Local author Lisa Graff will sign copies of her latest book, “Up in the Sky So Blue,” from 1 to 3 p.m., Saturday, July 24, at Browseabout Books in Rehoboth Beach.
“Readers ask me where I got the idea to write my novel, ‘Up in the Sky So Blue.’ When I was a child, I loved to swing and wondered if I only pumped hard enough, could I disappear into another world?” said Graff, who writes the column Our Senior Yearbook for the Cape Gazette.
“I knew I wanted to enjoy the process, unlike the first book. My first novel, ‘Find Me Alone,’ published in 2017, was painful and based in part on my own family’s experience,” she said.
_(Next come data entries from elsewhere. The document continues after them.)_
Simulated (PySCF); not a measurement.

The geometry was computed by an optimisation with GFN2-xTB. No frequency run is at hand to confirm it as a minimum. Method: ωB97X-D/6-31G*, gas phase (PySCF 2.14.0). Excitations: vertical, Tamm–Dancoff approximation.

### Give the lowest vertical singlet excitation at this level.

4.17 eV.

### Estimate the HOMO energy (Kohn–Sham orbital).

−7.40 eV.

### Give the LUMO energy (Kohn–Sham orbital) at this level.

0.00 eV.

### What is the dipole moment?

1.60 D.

The second novel begins, “Marissa was nestled into what appeared to be an enormous head of lettuce. The plant felt like something her grandma called lamb’s ear, soft and velvety to the touch. She had been swinging in her own backyard. Where was her swing set?” Graff then asked herself, why does the girl go there? She decided that the answer was to escape a difficult situation at home. What if Marissa’s grandmother was getting too senile to care for her?
“A few years ago, I helped an elderly aunt transition into hospice,” Graff said. “Her husband had dementia. The experience of helping both of them was so painful to watch. Memory loss can be devastating and out of a person’s control. If adults have trouble coping, what must it be like for a child?”
Graff created the character of Dottie after her husband’s Aunt Dot, who hiked the Grand Canyon in her 80s. She wanted to portray a strong and loving grandmother whose health had deteriorated but who was deserving of respect.
“Every story has a theme, and as a teacher, I always asked my students, ‘What is the main idea or ideas?’”
Graff believes there are three major themes. “We all need help at times, and it’s difficult to ask for help. Oberon is the wise man who says to Marissa, ‘There’s always someone willing to help others.’”
A second theme is that each family is unique. Tommy and his mother are a happy family, and Tommy isn’t bothered that he doesn’t know his father.
A third theme is that death and grief are a part of life. Children and adults should be able to talk about it.
Graff said she needed to escape and go to the world of Aurora, just like Marissa did. “Reading is the best way to escape, the least harmful and the most rewarding,” she said.